Driver Colin French and fireman Zac Bond at the Mid Suffolk Light Railway.

Driver Colin French and fireman Zac Bond at the Mid Suffolk Light Railway.

These are exciting times at Suffolk’s only standard-gauge steam railway as it prepares for major developments on three fronts.


The Mid Suffolk Light Railway, which is based on the former Brockford station (confusingly in the village of Wetheringsett), is pressing ahead on three fronts as it consolidates a nationally-growing reputation.

The Middy has been operating steam trains on 400 metres of track since 2002 as it tries to recreate the atmosphere and operating style of a light railway before and during the Second World War.

It uses hired-in locomotives to pull authentic historic carriages on the line – but it is looking forward to a future when it can run its own train on a longer line into the Suffolk countryside.

There are three elements to its expansion plans.

It hopes to extend the running line by a further 600 metres to give it a 1,000-metre run with a small halt at the other end of the line.

This would give visitors a longer journey and give them a better taste of what life on a light railway was like.

It hopes to restore its own locomotive, a Hudswell Clarke 0-6-0 saddle tank engine that has not steamed since it was retired by British Sugar in 1970.

Volunteers expect the cost of the restoration to come out at £100,000 and to take five years – but once completed they will not have to rely on other locomotives to provide their power.

Finally the railway hopes to build an engine shed at Brockford to enable working locomotives, and carriages, to be stored out of the elements.

The Middy opened in 1902, but had the dubious honour of falling into receivership even before the first trains ran!

It operated until 1952 when, unable to compete with road traffic, it closed and the track was soon ripped up.

It was one of a number of light railways built across the country which mainly served rural areas where agriculture was an important industry.

Light railways were built to the standard gauge – their trains could continue on the main line. However they were built with minimal engineering, little ballast and followed the contours of the land more than main lines.

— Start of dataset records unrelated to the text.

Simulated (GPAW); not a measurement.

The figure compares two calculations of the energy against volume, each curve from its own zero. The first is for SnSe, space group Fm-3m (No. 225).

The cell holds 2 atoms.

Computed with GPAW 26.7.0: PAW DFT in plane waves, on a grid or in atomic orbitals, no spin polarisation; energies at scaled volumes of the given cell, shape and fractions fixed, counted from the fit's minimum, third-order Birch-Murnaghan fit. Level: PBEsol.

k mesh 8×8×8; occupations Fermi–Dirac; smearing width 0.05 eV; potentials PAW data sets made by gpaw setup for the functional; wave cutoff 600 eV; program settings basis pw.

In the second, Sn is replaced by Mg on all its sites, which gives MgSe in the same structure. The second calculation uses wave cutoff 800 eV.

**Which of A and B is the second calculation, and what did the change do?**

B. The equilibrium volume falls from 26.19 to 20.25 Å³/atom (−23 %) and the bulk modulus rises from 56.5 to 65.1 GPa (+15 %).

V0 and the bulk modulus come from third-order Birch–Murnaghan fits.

Therefore their trains, and the engines that pulled them, were lighter than on main routes – and their speed was restricted to 25mph.

The Middy ran from Haughley Junction (where the Cambridge route leaves the main line) to a field between Laxfield and Cratfield.

It was supposed to have run through to Halesworth, and to have a branch running from Kenton to Westerfield through Debenham, Helmingham and Otley – but these were never built after the money ran out.

The busiest days for the Middy were during the war when it served US airbases at Mendlesham and Horham – these are commemorated in the “Middy at War” event over the May Day bank holiday weekend every year. This year’s event should feature a fly-past by the only British-based Lancaster bomber that is still airworthy.

The Middy achieved national recognition in 2012 when it won the Heritage Railway Association Interpretation award for its work recreating its original atmosphere.

John Stark, from the Middy, said the recognition was important – but had to be seen as a step along the way to its development.

He said: “We aren’t going to ever be a large preserved line, but we do want to be able to really recreate what the Middy was all about and we are the only steam standard-gauge railway in Suffolk.”

The recognition has led to the railway successfully securing the loan of the original Kenton station sign that became part of the National Railway Museum collection after the 1952 closure.

The Middy held an open day earlier this month to show itself off to council leaders, local MP Dr Dan Poulter and the media in a bid to attract more visitors in advance of its 2014 season.

It gave visitors the chance to take to the footplate of its borrowed steam locomotive Wissington, and to hear what is planned for the future.